Instability in test/regress/sql/portals.sql

Started by Matthias van de Meentabout 1 month ago2 messageshackers
Jump to latest
#1Matthias van de Meent
boekewurm+postgres@gmail.com

Hi,

Internally at Databricks we've seen rare regression failures in the
portals.sql test, where the regression diff looks something like the
one attached in data_attachments_ed2b37649a9393b5.diffs.

It seems like this was caused by synchronized seqscans, which caused
the foo25ns cursor to start its seqscan not at the start of the table,
but instead with an offset into the table. This changed the output,
because that relied on the seqscan starting at the first page of the
table.

To stabilize this test, let's add SET synchronize_seqscans = off, as attached.

Kind regards,

Matthias van de Meent
Databricks (https://www.databricks.com)

Attachments:

data_attachments_ed2b37649a9393b5.diffsapplication/octet-stream; name=data_attachments_ed2b37649a9393b5.diffsDownload+4-4
v1-0001-Stabilize-syncscan-issue-in-pg_regress-portals.ou.patchapplication/octet-stream; name=v1-0001-Stabilize-syncscan-issue-in-pg_regress-portals.ou.patchDownload+5-1
#2Michael Paquier
michael@paquier.xyz
In reply to: Matthias van de Meent (#1)
Re: Instability in test/regress/sql/portals.sql

On Wed, Mar 11, 2026 at 03:11:36PM +0100, Matthias van de Meent wrote:

Internally at Databricks we've seen rare regression failures in the
portals.sql test, where the regression diff looks something like the
one attached in data_attachments_ed2b37649a9393b5.diffs.

It seems like this was caused by synchronized seqscans, which caused
the foo25ns cursor to start its seqscan not at the start of the table,
but instead with an offset into the table. This changed the output,
because that relied on the seqscan starting at the first page of the
table.

To stabilize this test, let's add SET synchronize_seqscans = off, as attached.

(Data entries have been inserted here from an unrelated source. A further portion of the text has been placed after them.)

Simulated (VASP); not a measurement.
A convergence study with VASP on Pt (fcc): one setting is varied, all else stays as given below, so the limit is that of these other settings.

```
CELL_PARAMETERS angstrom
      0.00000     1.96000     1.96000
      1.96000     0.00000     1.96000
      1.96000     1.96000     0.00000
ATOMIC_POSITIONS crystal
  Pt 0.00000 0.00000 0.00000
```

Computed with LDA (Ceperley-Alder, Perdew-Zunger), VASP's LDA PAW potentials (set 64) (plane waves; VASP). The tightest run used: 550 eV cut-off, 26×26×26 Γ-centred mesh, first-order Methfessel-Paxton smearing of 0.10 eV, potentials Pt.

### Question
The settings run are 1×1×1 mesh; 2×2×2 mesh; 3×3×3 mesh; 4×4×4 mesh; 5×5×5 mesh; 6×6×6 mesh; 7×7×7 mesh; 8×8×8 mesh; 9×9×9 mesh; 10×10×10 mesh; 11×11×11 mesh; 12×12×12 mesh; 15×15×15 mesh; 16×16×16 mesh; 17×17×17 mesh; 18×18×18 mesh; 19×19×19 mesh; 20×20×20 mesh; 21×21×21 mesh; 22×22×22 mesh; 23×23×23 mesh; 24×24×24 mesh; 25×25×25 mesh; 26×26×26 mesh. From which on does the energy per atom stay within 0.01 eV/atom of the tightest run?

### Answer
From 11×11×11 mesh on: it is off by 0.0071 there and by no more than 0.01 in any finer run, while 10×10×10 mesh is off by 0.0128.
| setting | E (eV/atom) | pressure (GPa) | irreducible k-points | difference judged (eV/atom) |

One could be reminded about cbf4177f2ca0, as well, when using a low
number of shared buffers. My question would be why only this test?
And isn't there some benefit in running this part of the test suite
with the parameter enabled?

Sync seqscans disabled is a pre-8.3 behavior, and I'd be tempted to
suggest that we drop the GUC while making the recovery test 027 use
more shared buffers but we tend to be really conservative with these
tests, so I doubt that this is going to happen. ;)

Or you could just force that on your end with a custom .conf file? We
have plenty of configuration that can influence the outcome of the
tests, and it is not obvious why this particular case is worth caring
for when it comes to the upstream core tests.
--
Michael